What once housed frozen veggie burgers, organic produce, and soy cheese will soon be home to age-old lamps and other antique decor. The Midtown Food Co-op, the city's only health-food cooperative, closed its doors July 25th after three years. An antiques store will take its place at the 2158 Central Avenue location.
The Midtown Food Co-op, which was owned and operated by its members, specialized in natural foods and health products. Members paid $25 per year to shop there and receive membership discounts. At its closing, the store had 500 members.
"We just didn't have enough money to keep it running because we didn't have enough support," said Casey Bryant, former manager of the co-op. "What's confusing is if 500 members spent $10 a week at the co-op, we would have had way more money than we needed to keep it open. But members just weren't shopping at the co-op."
Bryant also blamed some of the co-op's business practices. She said the store should have done more profit analysis and kept better track of inventory. She also suggested that they could have slightly raised prices and lowered the membership discount. These same suggestions were brought up by a board member two years ago but were quickly rejected by others on the board.
Bryant said the store was $80,000 in debt to various vendors and to the state for sales tax. Funds raised at a July 16th benefit for the co-op were used to pay off some of the debt. The benefit was intended to raise money to keep the store open.

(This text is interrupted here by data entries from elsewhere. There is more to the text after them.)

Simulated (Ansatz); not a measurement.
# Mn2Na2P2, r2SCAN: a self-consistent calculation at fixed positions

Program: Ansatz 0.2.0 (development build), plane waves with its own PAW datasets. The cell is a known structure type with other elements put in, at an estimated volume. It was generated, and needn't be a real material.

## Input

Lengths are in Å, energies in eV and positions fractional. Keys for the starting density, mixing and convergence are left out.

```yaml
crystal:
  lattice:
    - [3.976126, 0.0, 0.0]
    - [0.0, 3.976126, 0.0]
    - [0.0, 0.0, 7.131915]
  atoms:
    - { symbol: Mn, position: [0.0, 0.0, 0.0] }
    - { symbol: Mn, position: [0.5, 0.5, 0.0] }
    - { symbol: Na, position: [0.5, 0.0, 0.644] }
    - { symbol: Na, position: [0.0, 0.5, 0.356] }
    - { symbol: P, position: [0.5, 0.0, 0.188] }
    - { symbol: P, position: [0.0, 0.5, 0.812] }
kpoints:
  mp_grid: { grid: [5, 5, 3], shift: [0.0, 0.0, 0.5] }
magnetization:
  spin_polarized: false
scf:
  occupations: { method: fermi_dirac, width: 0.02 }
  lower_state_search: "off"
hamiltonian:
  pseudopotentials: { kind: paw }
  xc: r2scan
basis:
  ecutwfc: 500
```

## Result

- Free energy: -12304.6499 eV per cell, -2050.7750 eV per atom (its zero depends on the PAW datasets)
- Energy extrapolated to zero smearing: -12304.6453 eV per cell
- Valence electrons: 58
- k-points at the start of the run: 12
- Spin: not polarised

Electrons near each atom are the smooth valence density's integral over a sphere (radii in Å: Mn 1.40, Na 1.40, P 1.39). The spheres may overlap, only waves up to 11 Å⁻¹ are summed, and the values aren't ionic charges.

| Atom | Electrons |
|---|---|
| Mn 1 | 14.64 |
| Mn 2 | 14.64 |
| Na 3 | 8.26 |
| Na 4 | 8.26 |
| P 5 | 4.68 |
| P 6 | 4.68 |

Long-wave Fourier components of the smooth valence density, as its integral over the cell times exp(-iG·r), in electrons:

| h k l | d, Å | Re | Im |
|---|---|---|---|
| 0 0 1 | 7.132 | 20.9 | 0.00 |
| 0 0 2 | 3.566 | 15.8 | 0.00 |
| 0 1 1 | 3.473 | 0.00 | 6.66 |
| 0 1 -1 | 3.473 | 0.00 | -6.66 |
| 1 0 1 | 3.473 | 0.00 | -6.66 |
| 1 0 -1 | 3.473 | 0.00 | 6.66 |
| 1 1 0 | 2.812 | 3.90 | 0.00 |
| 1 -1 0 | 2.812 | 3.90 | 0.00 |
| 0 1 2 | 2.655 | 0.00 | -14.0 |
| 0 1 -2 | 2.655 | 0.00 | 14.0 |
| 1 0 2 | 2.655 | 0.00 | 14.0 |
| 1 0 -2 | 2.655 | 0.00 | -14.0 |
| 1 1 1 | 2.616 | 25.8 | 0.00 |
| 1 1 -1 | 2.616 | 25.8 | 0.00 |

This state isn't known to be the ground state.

Bryant and a few former members are planning on starting a buyer's club, which she says is like a co-op without the storefront. Members place orders through catalogs of socially conscious food vendors.
"People like big, clean pretty Wal-Mart-style stores. They think bigger is better," said Bryant. "People would always tell me they'd get better deals at Square Foods or Wild Oats, when their prices were really about the same as ours."